LONDON/CAPE TOWN (Reuters) - Top executives at Glencore and Xstrata are hammering out the final details of a proposed $80 billion (50 billion pound) merger, including the premium on offer by the commodities trading giant to secure approval from the miner’s shareholders.
Sources involved in the talks have told Reuters the sweetener is likely to be “high single digit to low double digit”. One source familiar with the companies said a ratio of 2.7 to 2.8 Glencore shares per Xstrata share was currently on the table, implying a premium of roughly 8 percent based on last Wednesday’s closing price.
“I think a 2.8 ratio is relatively modest, but reasonable,” said Nik Stanojevic, analyst at Brewin Dolphin.
“Xstrata is not a takeout target for anyone else on account of Glencore’s stake.”
Xstrata, the world’s fourth-largest diversified miner, announced last week that it was in discussions with Glencore, already its single largest shareholder, a move expected ever since Glencore’s $10 billion listing last May.
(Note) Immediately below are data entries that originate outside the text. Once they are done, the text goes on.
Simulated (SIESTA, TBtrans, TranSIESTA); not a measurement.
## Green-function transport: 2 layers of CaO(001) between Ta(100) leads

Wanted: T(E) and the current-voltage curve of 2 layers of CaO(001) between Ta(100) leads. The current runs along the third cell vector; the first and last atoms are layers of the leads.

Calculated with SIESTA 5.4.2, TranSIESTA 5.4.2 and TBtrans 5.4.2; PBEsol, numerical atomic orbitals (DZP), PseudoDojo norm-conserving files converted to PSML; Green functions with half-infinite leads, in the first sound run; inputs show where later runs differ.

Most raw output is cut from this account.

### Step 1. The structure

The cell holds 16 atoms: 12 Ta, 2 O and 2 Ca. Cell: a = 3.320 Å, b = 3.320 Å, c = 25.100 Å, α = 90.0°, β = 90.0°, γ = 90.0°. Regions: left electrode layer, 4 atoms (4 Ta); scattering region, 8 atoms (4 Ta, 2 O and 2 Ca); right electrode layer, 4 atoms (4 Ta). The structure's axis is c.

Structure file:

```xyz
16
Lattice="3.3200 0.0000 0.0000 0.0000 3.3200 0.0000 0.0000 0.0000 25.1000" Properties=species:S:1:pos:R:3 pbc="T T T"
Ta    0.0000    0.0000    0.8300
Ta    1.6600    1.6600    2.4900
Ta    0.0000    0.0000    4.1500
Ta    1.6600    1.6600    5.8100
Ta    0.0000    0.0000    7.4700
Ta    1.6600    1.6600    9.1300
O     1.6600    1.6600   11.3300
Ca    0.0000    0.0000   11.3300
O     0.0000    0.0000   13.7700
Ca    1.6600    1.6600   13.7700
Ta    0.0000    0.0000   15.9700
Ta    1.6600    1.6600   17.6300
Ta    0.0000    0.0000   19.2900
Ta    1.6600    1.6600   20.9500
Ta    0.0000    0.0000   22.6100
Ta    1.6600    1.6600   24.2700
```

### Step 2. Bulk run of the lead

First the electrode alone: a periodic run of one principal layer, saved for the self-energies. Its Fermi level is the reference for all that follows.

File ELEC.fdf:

The premium on offer from Glencore, which is expected to detail the terms of the all-share deal as early as Tuesday, has been a point of disagreement in the past, and Xstrata shareholders have consistently said they will need to see a sweetener that recognises the company’s growth potential.
Mark Kelly, of London-based financial services firm Olivetree Securities, said Glencore could still tweak the premium a little beyond 2.8 if it needed to.
“I would expect that sufficient diligence has been done with shareholders to ensure that whatever comes out gets done,” he said.
At 1500 GMT, Glencore’s shares had fallen four percent and Xstrata was down 2 percent, compared with a 0.8 percent decline for the FTSE350 mining index.
Some independent Xstrata shareholders have told Reuters that they must be compensated for loss of the company’s long-term growth.
“Xstrata has higher quality assets with better growth prospects over the next five and ten years than Glencore,” said Richard Buxton, head of UK equities at fund manager Schroders. “We therefore need to be adequately compensated for the dilution of that quality and growth.”
Sources familiar with the discussions point to a jump in Xstrata’s shares since the deal was announced, as by Friday’s close, the stock was already up 33 percent against the average over the previous three months.
“Given the volatility in the share prices since the deal was announced, I wouldn’t have thought an 8 percent premium would matter much,” said John Robinson, chairman of Global Mining Investments (GMI), a fund managed by BlackRock with shares in both Glencore and Xstrata.
“The key thing is the synergy that’s generated. If they get the deal done, it’s worth it,” he said.
Analysts at Credit Suisse estimate the synergies at around $468 million, roughly 5 percent of combined 2012 net income, thanks to a better use of Glencore’s marketing capabilities, and rating agencies are already pointing to an improved debt profile.
“Based on our analysis, an exchange of three Glencore shares per Xstrata share would be earnings accretive for Glencore and Xstrata shareholders,” Christopher LaFemina, analyst at Jefferies in London said.
“A smaller premium offer of 5-10 percent is probably coming and would likely be high enough to win over Xstrata shareholders as the strategic benefit of a merger should offset small earnings dilution (for them).”
Xstrata, in which Glencore already has a 34 percent stake, announced last week it had been approached by the world’s largest diversified commodities trader and was in talks over a deal that would be the largest in the sector since Rio Tinto’s takeover of Alcan in 2007.
The two, which would combine one of the world’s largest traders with mining assets from New Caledonia to the Democratic Republic of Congo, are expected to use their combined clout to look at other deals, backed by an improved debt profile.
Sources earlier told Reuters the two groups, which restarted discussions before Christmas, have reached an understanding on the structure of the combined group’s management.
Xstrata is expected to take a majority of seats on the board, and would keep its chairman, City heavyweight John Bond, as well as its chief executive, Mick Davis, and its chief financial officer, Trevor Reid.
Glasenberg, who will be the largest single shareholder in the combined entity, is expected to hold a deputy position.